Boy wizards are all the rage around the world. In America, a few religious loonies seem to believe that waving a stick and shouting “Accio!” really will make their children’s broomsticks wobble towards them before they go out for a bacchanal in the night, but mostly those in the first world seem to agree that it’s all in good fun. (Unless you’re Kathleen Duey, out to write the most grim, bleak and awesome book about boy wizards ever penned).
And then we come to Nigeria:
Evangelical pastors are helping to create a terrible new campaign of violence against young Nigerians. Children and babies branded as evil are being abused, abandoned and even murdered while the preachers make money out of the fear of their parents and their communities
Sam Ikpe-Itauma is one of the few people in this area who does not believe what the evangelical ‘prophets’ are preaching. He opened his house to a few homeless waifs he came across, and now he tries his best to look after 131.
‘The neighbours were not happy with me and tell me “you are supporting witches”. This project was an accident, I saw children being abandoned and it was very worrying. I started with three children, then every day it increased up to 15, so we had to open this new place,’ he says. ‘For every maybe five children we see on the streets, we believe one has been killed, although it could be more as neighbours turn a blind eye when a witch child disappears.

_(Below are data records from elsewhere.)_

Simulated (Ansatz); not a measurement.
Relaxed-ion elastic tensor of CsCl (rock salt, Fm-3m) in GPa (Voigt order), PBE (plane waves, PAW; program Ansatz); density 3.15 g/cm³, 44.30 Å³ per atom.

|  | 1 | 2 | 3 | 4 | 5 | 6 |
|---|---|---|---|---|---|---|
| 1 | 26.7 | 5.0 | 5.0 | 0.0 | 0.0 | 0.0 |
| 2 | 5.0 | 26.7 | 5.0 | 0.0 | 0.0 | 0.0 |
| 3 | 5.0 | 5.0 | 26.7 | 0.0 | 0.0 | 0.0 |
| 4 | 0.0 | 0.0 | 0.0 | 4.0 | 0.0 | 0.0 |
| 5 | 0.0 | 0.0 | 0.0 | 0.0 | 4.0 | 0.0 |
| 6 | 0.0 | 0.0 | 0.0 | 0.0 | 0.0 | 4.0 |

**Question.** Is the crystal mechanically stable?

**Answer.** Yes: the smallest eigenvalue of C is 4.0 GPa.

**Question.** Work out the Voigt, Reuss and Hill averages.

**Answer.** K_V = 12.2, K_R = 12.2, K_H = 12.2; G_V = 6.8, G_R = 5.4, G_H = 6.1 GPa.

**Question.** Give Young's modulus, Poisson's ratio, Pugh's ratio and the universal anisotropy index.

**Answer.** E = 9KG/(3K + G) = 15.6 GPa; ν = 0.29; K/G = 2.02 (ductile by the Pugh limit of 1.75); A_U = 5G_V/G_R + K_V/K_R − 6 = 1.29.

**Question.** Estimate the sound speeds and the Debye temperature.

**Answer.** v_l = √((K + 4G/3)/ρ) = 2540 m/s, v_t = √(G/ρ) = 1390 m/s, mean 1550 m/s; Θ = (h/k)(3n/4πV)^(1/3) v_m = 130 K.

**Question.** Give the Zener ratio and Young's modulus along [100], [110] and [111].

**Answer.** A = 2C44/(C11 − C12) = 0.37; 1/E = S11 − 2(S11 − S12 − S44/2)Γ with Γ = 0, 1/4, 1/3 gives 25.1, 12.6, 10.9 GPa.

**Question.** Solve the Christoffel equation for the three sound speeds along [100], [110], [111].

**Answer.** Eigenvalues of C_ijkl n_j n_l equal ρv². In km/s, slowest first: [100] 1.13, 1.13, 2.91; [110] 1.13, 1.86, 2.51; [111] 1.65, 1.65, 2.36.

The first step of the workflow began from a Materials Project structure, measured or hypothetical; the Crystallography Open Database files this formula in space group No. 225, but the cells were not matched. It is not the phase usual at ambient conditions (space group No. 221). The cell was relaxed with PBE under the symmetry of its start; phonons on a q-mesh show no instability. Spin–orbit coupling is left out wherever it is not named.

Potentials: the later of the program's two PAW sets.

In a nearby village The Observer came across five-year-old twins, Itohowo and Kufre. They are still hanging around close to their mother’s shack, but are obviously malnourished and in filthy rags. Approaching the boys brings a crowd of villagers who stand around and shout: ‘Take them away from us, they are witches.’ ‘Take them away before they kill us all.’ ‘Witches’.
The woman who gave birth to these sorry scraps of humanity stands slightly apart from the crowd, arms crossed. Iambong Etim Otoyo has no intention of taking any responsibility for her sons. ‘They are witches,’ she says firmly and walks away.
I’ve visited Nigeria. I drove from Port Harcourt through Lagos to Accra, Ghana in a taxicab during the height of the Harmatan winds. It took us over two days, and I will never forget my experiences there. I saw many things that I’d previously only encountered in novels: child amputees from tribal wars, lepers, polio victims, endless corrupt public officials, and a particularly violent, bloody form of animistic Christianity. I also loved it– the people we encountered, the fufu and kenke sold on the side of the road, the kola nuts, the women selling water and live fowl and anything else they could find from baskets on their heads. Nigeria is a beautiful country, but most of its people are numbingly poor, in a way I’m sure I still don’t understand. They are also very religious. When we first left Port Harcourt, our taxi driver was a taciturn man with a particularly gory crucifix hanging on his rear view mirror, and a bumper sticker in a cheesy-yet-disturbing blood drip font that read: “The blood of Jesus drenches this car.” I had the strangest feeling that he meant it literally.
And so, horrifying as it is, this story doesn’t really surprise me. Nigeria has the perfect combination of extreme poverty and extreme religiosity that makes it sadly easy for unscrupulous child-murderers like these pastors take advantage of their “flock”. Imagine, these parents are paying the pastors to murder their children! I’ve emailed the Observer to ask if there is any method of donating to the child refugee farm referenced in the story. I’ll post the details here if I get them.